By R. K. Narayan (1906-2001)– A friend brought me this book from a trip to India, where the acclaimed author is well appreciated for his classic tales. They combine a deceptively simple narrative style and acute perceptions of human nature in all its absurdity and poignancy. Graham Greene was an early Narayan admirer and helped bring his work to attention in the West.
In this novella, the hero, Margayya, although indubitably Indian, also is “a type which should have taken its place long ago in world literature because he exists everywhere.” Margayya, whose name means “the one who showed the way,” indeed does show the way, although his ultimate destination is not what he hopes or has planned. His story begins in his early career, sitting daily underneath a banyan tree at the center of his dusty village with his small box of forms and pens, helping peasants sort their finances, brokering loans, and earning barely enough to keep his wife and adored son, Balu, in food.
Over the course of the book, his financial prospects greatly improve, Balu grows up, and Margayya rises to great heights on the back of his miraculous financial innovation that the reader recognizes as, essentially, a Ponzi scheme. But ungrateful Balu proves Margayya’s undoing, and the lesson stretches beyond the financial calamity it produces: “The only element that kept people from being terrified of each other was trust—the moment it was lost, people became nightmares to each other.”

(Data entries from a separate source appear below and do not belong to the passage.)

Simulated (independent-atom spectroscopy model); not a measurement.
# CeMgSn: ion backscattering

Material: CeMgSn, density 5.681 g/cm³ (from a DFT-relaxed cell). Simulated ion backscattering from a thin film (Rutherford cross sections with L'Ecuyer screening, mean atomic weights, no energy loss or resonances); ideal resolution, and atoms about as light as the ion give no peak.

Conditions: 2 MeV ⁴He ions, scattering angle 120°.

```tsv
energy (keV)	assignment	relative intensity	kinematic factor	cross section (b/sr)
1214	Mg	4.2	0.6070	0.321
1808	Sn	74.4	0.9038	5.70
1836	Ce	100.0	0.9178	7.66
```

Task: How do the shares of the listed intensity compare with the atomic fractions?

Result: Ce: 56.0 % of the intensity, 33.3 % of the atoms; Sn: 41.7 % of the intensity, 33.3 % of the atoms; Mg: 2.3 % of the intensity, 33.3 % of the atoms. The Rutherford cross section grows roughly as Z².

As the plot winds toward the inevitable, Margayya’s vanities, his obliviousness disguised as business acumen, and the jockeying for advantage of everyone around him—in an economic environment where so little advantage is to be had—provides ample fodder for the kind of laugh-at-ourselves “humour that knows no national boundaries,” says Der Kurier, Berlin, also the source of the earlier quote.
The story takes place in the mid-1920s to 1940s, when colonial rule in India was drawing to a close and the country’s legendary legacy of bureaucracy was increasingly entrenched. This exchange between two of Margayya’s acquaintances sums up the incessant frustrations:
The first man is commenting on his difficulties getting a nuisance business moved somewhere else: “. . . you know what our municipalities are!”
Second man in an aside to Margayya: “He is himself a municipal councillor for this ward . . . and yet he finds so much difficulty in getting anything done. He had such trouble to get that vacant plot for himself—”
First man: “I applied for it like any other citizen. Being a municipal councillor doesn’t mean that I should forgo the ordinary rights and privileges of a citizen.”
Well said. I laughed out loud.
In the introduction to another of his books, Narayan says that in India “the writer has only to look out of the window to pick up a character and thereby a story,” and in Margayya he has selected an unforgettable protagonist and packed his tale with humanity.